Sundays are for getting back in the saddle. And so after an extended Christmas break, the Sunday Papers returns with a roundup of the best writing about videogames from across the week (and beyond).

Game developer and founder of the studio who made Hand of Fate, Morgan Jaffit, wrote this past week about the cost of doing business. That cost is online abuse, which Jaffit argues has become normalised. It's hard to disagree and I think a lot about how what we write here at RPS can better shape the discussion that surrounds videogames.

Yet there’s a striking difference, in 2018 at least. In the last twelve months a single topic has come up every time I’ve spoken developer-to-developer either in person or online : abuse. The difference between my Grandfather and I is that he did his work in peace. While there were surely frustrated punters, the chance of one of them calling my Grandfather lazy to his face was small. None would pull him up to call him greedy, stupid, ignorant or bad at his job.

Yet every game developer receives these messages daily.

Supreme Commander Forged Alliance is the best real-time strategy game ever made, so of course I was interested to read this Making Of about the base game. There's lots of quotes in there from the game's lead designer, Chris Taylor.

Today, Taylor is working on a brand new RTS which he hopes to talk more about in 2018. "My goal is to take the experience to a whole new level and break the genre out of the rut it's been in for what seems like an eternity," he says. Having already done that twice with Total Annihilation and Supreme Commander, we should have high hopes the designer can achieve his objective. "With SupCom, we knew there were a few ambitious and silly features in there that we could have cut - but we didn't know they were like that until we implemented them. And why even bother making games if you're shy about something being useless or unnecessary in a game? You have to take chances, try things and see what works, especially if you want to push the boundaries and create something new and unique. People who do that truly love to explore the unknown, and those are the types of people that worked on Dungeon Siege and the SupCom games."
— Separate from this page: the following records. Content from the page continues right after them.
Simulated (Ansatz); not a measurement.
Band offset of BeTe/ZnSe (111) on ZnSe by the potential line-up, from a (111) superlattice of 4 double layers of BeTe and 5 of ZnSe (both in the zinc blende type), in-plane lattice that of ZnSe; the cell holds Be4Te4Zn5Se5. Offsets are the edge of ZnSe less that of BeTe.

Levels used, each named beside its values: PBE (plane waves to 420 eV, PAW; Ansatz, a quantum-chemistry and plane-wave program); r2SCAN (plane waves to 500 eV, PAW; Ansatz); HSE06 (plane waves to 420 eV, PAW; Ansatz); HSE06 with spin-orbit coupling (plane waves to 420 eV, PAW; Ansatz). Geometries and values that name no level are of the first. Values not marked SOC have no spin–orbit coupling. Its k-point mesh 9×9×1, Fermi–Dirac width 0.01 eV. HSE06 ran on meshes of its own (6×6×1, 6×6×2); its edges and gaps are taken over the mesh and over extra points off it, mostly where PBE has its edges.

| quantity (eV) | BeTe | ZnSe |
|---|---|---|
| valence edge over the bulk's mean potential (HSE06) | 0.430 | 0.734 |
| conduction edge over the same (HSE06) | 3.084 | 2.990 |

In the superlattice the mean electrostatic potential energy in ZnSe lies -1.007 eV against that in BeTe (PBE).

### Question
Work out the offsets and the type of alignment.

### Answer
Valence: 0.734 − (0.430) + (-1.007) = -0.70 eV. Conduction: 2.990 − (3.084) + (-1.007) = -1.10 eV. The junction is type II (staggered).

I liked US Gamer's list of indie games to watch out for in 2018. There's a few things on there that weren't previously on my radar, and a few I'd forgotten about.

Before I was officially writing about games, back when I was still just a lowly intern, one of the first news stories I remember writing was about a new teaser trailer for Knuckle Sandwich, the fanciful RPG from game developer Andrew Brophy. While some may compare it fondly to the likes of Earthbound, Knuckle Sandwich takes the cutesy pixelated RPG formula to, uh, low-poly Pokemon battles against Garfield-type critters, exploring the woes of living in a new city, and it's somehow laced with even more eccentricities. With a guaranteed release window of this year, I suspect Knuckle Sandwich will be the game to take players by surprise.

I enjoyed this profile of MDickie, the independent developer best known for clunky, bizarre work like The You Testament, who has now hit it big as a mobile game developer.

Dickie said he'd been working all day, every day on games and it no longer appealed financially, creatively, or personally. So at the depths of his despair, frustrated by the lack of critical acclamation for his games, Dickie stepped away from the hobby that he wanted to turn into a career. He started developing educational apps alongside being a teacher, a move that coincided with a big drive in the UK education system to integrate technology such as interactive whiteboards and iPads into the classroom. Nine years of work had come to an end—and he never planned to return to game development.

Final Fantasy 12's remaster is coming to PC. That news prompted someone in the RPS Slack to dig up this post by Robert Yang from last year which i) celebrates the efficient use of texture memory in the original PS2 release and ii) criticises the remaster for what it does to the environment textures.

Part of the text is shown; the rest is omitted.